Halsey, Kesha seek the best mix of empowerment and weirdness



Both Halsey (Ashley Frangipane) and Kesha (Sebert) debuted in the mid-teens as purveyors of the odd and outrageous. Intervening years have seen singers from Billie Eilish to Solange steering pop into bizarre time signatures and stranger arrangements. Halsey and Kesha have new January albums emphasizing women’s empowerment, but they keep things weird for weirdness’ sake.

Halsey meets both goals in Manic (Capitol Records). She’s always collaborated with A-listers, and here welcomes such guests as Alanis Morissette and BTS’ Suga to Manic’s 16 glitzy and unique tracks. Halsey no doubt knows her best moments are the simplest, in unadorned tracks like “Clementine,” but the Jan. 10 video release of “You Should Be Sad,” melding country line-dance and orgy, shows that she can hardly be called trite.

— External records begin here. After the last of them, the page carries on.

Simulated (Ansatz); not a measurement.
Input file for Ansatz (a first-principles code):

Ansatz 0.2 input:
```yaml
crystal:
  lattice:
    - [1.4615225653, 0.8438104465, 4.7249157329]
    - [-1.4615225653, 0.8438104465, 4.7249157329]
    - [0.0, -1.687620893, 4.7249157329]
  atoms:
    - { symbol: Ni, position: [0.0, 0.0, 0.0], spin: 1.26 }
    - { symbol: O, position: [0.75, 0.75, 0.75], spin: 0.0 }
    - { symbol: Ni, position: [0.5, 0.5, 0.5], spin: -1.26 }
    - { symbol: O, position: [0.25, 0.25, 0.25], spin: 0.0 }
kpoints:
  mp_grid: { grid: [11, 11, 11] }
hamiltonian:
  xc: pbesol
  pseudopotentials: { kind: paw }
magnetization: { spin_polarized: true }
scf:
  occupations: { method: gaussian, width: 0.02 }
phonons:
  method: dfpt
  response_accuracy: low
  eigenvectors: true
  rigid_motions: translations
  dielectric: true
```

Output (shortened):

Kesha, though, can claim more genuine country influence in High Road (RCA/Kemosabe), surprising given her hip-hop drunkard’s anthem “Tik Tok.” After breaking from producer Dr. Luke, Kesha recorded a mostly country liberation album, Rainbow, in 2016. Her new effort recruits Brian Wilson and country bad-boy Sturgill Simpson as collaborators. Tracks that resemble Maren Morris, like “Resentment,” stand out, though rowdier hits like “Raising Hell” prove Kesha just wants to have fun.